Article on the finding of a Jewish amulet from the 3rd century CE in a child's grave in the Austrian city of Halbturn.

Article by Dan Levene on Aramaic incantation bowls. He discusses one of the bowls that uses the get formula to expel demons. Here's a link to a photograph of the bowl - http://www.edshare.soton.ac.uk/5331/.

Virtual Magic Bowl Archive at the University of Southampton (created by Dan Levene).

Traditions of Magic in Late Antiquity online exhibit at the University of Michigan.

A printing plate for an amulet from Slovakia (1832). The amulet is against Lilith, to protect the mother and new-born child. From the website of the Center for Jewish Art at the Hebrew University of Jerusalem.

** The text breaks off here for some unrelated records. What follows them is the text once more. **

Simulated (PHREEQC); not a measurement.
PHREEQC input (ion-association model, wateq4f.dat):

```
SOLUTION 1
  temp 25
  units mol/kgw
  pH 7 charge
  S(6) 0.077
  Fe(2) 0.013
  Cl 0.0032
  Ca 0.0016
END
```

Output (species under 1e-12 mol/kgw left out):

A short blog post on one of the Babylonian magical bowls held by the University of Pennsylvania museum (from Nippur - published by Montgomery).  It's a very nice photograph of the bowl.

Speaking of Montgomery, his Aramaic Incantation Texts (1913) is also now available from Google Books as a PDF download - very handy. The bowl mentioned in the blog post above is #2 in Montgomery's book.

My course on Jewish magic this semester

I just started teaching my course on "Jewish Folk Religion: Magic and Ritual Power." When I was putting in a book order for the course, I included Joshua Trachtenberg's Jewish Magic and Superstition (1939) because it's a classic and much of it is still very useful. I found out from the bookstore that it's now available in its entirety from Google Books (for free) and that Sacred Texts.com has also just put it online - at http://www.sacred-texts.com/jud/jms/index.htm. I think the Sacred Texts version is easier to use. Both versions have all of the illustrations as well as the notes.

For those interested in seeing the course syllabus, I've posted it as a Page (see link on right side) , leaving out the sections that are only of interest to the students in the course (like the rules for how to behave in the classroom), but including everything else.

It was interesting putting together the syllabus. I first taught the course in 2004, but I wanted to include more anthropological theory (it's now cross-listed with the anthropology department), so the first three weeks are devoted to theory. At the end of the course I'm going to include more about contemporary Jewish magic, principally in Israel. I found a good article by Zion Zohar on the invention of the Pulsa DeNura curse and its use in Israeli politics - "Pulsa De-Nura: The Innovation of Modern Magic and Ritual" (Modern Judaism 27 [2007] 72-99). I'd like to find more articles in English about other manifestations of Jewish rituals to gain power in contemporary Israel - especially about the use of amulets and the contemporary use of the ritual to exorcise a demon, and how it has become politicized.

Thursday, September 01, 2011

Endeavour Crater - on Mars

Another beautiful NASA photo, this time of Mars, not Earth. It was taken by the Mars rover Opportunity at the Endeavour Crater, just as it was entering the crater. For details, see Mars Rover’s Discovery Excites NASA Scientists.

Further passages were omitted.